Sometimes you’re taking steps towards a more satisfying career without really knowing. At least, that’s what happened to me, and momentum built up from there.
Nearly a year and a half ago I started blogging for Queercents because I had just completed a class on finance, and I wanted to apply what to I learned. Although I was working as a paralegal in financial institution litigation, my job had nothing to do with money on the personal level. I thought, Heck, I’ll do this blogging stuff for fun.
Much to my surprise, I found that it came rather easy to me, although of course there were nights my fist would pound the desk and I’d curse the very idea of writing. But once I finished a post, I forgot all about the momentary misery and loved blogging as a creative outlet again.
Then a strange series of events happened after the first few months of blogging. I started reading a lot of books about freelance writing. I lined up my Google Reader with niche sites about the topic too, as well with Internet commerce and entrepreneurship sites. I basically immersed myself in those subjects. I wasn’t entirely aware of it at the time, but I was crawling towards some kind of tipping point.
The real tipping point came when I lost my job, and I had to decide whether to stay in a line of work I didn’t like or become what’s now a cliché: guy gets fired and finds his career bliss.
Call me campy, because I wanted to be that cliché.
Luckily I had plenty of time on my hands to read through career guides and learn what I talked about last week — that in order to achieve career bliss, I’d have to take extensive inventory of myself, get advice, make plans, execute them, and keep refining plans.
I wish I could say the process is fun and games, but it’s hard work that requires solid dedication.
When you’re making a career transition, sometimes you have to start off at an entry-level position. Or in my case, you have to go school and then try to find an internship or something entry-level.

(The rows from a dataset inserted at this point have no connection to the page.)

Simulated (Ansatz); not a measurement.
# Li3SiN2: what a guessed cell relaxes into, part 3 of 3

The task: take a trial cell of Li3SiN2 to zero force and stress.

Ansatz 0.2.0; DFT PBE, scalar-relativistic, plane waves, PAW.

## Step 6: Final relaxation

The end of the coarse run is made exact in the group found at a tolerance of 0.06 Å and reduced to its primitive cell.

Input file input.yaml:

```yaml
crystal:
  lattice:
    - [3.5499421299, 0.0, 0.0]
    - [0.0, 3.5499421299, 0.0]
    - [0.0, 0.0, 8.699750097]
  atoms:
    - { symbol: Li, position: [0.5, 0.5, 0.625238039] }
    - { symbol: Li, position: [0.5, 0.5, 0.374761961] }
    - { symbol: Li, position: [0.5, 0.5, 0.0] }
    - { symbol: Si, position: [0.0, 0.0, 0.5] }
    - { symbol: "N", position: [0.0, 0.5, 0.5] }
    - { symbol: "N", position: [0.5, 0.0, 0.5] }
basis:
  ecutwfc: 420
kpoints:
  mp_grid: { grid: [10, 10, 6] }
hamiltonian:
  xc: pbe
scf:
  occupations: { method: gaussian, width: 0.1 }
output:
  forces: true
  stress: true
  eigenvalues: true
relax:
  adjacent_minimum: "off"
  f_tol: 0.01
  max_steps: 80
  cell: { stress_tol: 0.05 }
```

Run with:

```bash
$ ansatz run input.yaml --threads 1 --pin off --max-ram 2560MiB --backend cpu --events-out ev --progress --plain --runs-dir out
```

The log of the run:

I’ve always loved learning, so I didn’t mind that all the legwork I put into refining my career goals indicated that a year of school for multimedia training would help me find rewarding work.
Having stamina and enduring the process of learning is perhaps the trickiest part. I find myself getting tripped up by some old habits. I’ll let ambition get the best of me sometimes, and I try to tackle tough projects. I sometimes get frustrated because I’m in a new field, and my output doesn’t quite come out the way I had hoped. But that’s the process of learning and improving.
That axiom about how you can’t teach an old dog new tricks is wrong: some old dogs are stubborn and don’t want to learn.
The most important lesson I’ve learned about making a career transition into something I truly care about is learning to pace myself. I’m quite passionate about having found a field where I get to create things. When a project moves along according to plan, I’m elated. When I hit a roadblock (like I did this past week), I’m furious.
Trying new things, experimenting, pushing yourself to reach higher levels in a field that’s new can make you aware that you have very delicate feelings about the decision you’ve made to make a career transition.
To me, that’s the essence of the early phase of a career transition. You’re like a newborn for a while. You’re blind at first, you start learning the basics, then you start specializing, and eventually, you gain confidence. You just have to keep growing, even if there’s struggle.
There’s an amazing line Tony Kushner wrote in his musical “Caroline or Change” that I’m going to close with because I’m gay and I believe all life lessons are in theater and “The Golden Girls.”
The character Dotty sings to Caroline:
“But folk can’t just surrender to their fears / I know it hurt to change / It actually hurts learning something new / and when you’re full grown, it’s harder, that’s true — / it feel like you have got to break yourself apart / it feel like you got to break your own heart / but folk do it. They do / Every day, all the time”
Couldn’t have said it better myself.